Trojan Detection Sharpened by Behavioral Feature Selection, Not Bigger Models

Malware analysts spend a lot of time deciding which signals from a sandbox run are worth keeping. A sample executed in a controlled environment can generate hundreds of measurable attributes covering file structure, registry edits, process behavior, and network traffic. Most of those attributes add noise. A recent study works through this problem in detail, and the part that earns attention from working defenders is the feature selection, not the deep learning model attached to it.

The team built a detection framework for Windows-based IoT and industrial IoT gateways. They assembled 3,000 Windows executables, ran each one through the ANY.RUN sandbox, and recorded behavioral, static, and network-level data for every sample. The samples were labeled benign, suspicious, or malicious. From the raw output, they pulled an initial pool of 146 features and reduced it to a working set of 33. A custom neural network they call TrDNN then classified the samples, and they compared it against ten common machine learning and deep learning models. The classification results came out strong. For a cybersecurity reader, the more useful material sits in how the 33 features were chosen and what those features say about current Trojan tradecraft.

The retained features map to the stages of a Trojan compromise. Persistence shows up through registry autorun keys, scheduled tasks, Windows service installation, and startup-folder edits. Execution and evasion appear through process injection into trusted processes such as explorer.exe and svchost.exe, memory-allocation calls, hidden-window execution, and User Account Control tampering. Command-and-control activity comes through in low-jitter beaconing intervals, HTTP POST and PUT patterns that point to data exfiltration, encrypted outbound bursts, and traffic concentrated on a small number of endpoints. Binary-level signals round it out, including PE header anomalies, high section entropy, and unsigned executables sitting in system directories.

The exclusions are equally informative. The team dropped privilege-token manipulation, generic HTTP communication chains, and abuse of living-off-the-land binaries such as PowerShell and regsvr32. These behaviors carry real weight in an investigation, and they appear across ransomware, worms, and red-team tooling, which lowers their value for separating Trojans from everything else. That reasoning is a reminder that a signal common to many threat types can still be a poor discriminator for one of them.

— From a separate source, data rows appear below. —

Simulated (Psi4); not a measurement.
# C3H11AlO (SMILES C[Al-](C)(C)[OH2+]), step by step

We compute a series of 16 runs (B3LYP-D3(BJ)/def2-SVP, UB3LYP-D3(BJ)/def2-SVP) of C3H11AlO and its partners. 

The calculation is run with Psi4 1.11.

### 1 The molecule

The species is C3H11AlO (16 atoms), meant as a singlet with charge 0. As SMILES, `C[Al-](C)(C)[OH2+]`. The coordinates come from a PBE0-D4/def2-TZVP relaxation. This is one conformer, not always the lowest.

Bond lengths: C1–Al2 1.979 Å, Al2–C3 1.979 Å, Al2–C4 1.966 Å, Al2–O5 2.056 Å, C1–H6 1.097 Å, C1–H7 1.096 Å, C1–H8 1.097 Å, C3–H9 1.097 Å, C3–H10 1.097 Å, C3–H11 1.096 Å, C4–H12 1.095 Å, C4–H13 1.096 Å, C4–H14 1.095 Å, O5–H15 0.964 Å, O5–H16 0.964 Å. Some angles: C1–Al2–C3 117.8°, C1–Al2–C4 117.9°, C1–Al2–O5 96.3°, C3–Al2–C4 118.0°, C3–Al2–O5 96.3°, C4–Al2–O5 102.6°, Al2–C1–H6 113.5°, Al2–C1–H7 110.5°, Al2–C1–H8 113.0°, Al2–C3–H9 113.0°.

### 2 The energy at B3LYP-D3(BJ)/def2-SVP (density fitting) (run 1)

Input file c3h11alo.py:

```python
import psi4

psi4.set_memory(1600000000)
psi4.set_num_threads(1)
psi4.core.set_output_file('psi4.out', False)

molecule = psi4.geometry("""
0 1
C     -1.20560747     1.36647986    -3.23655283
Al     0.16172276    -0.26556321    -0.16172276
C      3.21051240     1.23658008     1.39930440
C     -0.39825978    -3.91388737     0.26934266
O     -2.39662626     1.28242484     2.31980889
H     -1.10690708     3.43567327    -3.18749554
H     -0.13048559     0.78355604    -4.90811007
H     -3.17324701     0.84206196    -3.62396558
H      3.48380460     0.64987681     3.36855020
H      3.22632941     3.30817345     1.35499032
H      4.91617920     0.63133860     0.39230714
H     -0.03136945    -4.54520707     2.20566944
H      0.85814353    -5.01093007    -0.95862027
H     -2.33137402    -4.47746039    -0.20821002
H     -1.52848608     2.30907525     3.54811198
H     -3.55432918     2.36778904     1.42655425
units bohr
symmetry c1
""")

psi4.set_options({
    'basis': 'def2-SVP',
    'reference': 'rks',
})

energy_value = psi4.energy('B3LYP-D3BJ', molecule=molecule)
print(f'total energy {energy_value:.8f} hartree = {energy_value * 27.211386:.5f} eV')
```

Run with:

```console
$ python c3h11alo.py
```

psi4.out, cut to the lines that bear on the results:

The researchers ran the framework as a continuous monitoring loop driven by the Windows command line, using built-in utilities such as tasklist, netstat, and wmic to enumerate processes, extract the 33 features, and pass them to the trained model. They report stable operation on a standard enterprise workstation with an Intel Core i7 processor and 32 GB of RAM, with no GPU or specialized hardware. The loop runs on a three-minute cycle, which they settled on after stress testing. That setup matters for environments with operator workstations, human-machine interfaces, and supervisory systems, where Windows is common and spare compute is limited.

The researchers are direct about the constraints. The dataset is moderate in size and comes from a single sandbox source, which raises the question of how well the model generalizes to samples it has never seen. Trojans engineered to stay dormant may never surface during a given monitoring window, since the system depends on observing live behavior. Sophisticated malware that detects sandbox conditions can suppress its activity and feed the model misleading data. The platform constraint carries the most operational weight: the pipeline targets Windows, while many IoT devices run embedded Linux, real-time operating systems, or microcontroller firmware.

The transferable lesson runs deeper than one model. Strong detection came from disciplined, domain-informed feature work that isolated behaviors specific to Trojan activity. Defenders can apply that thinking to their own pipelines: identify the signals tied to a threat's lifecycle, discard the ones that fire across every category, and keep the detection logic understandable to the analysts who maintain it.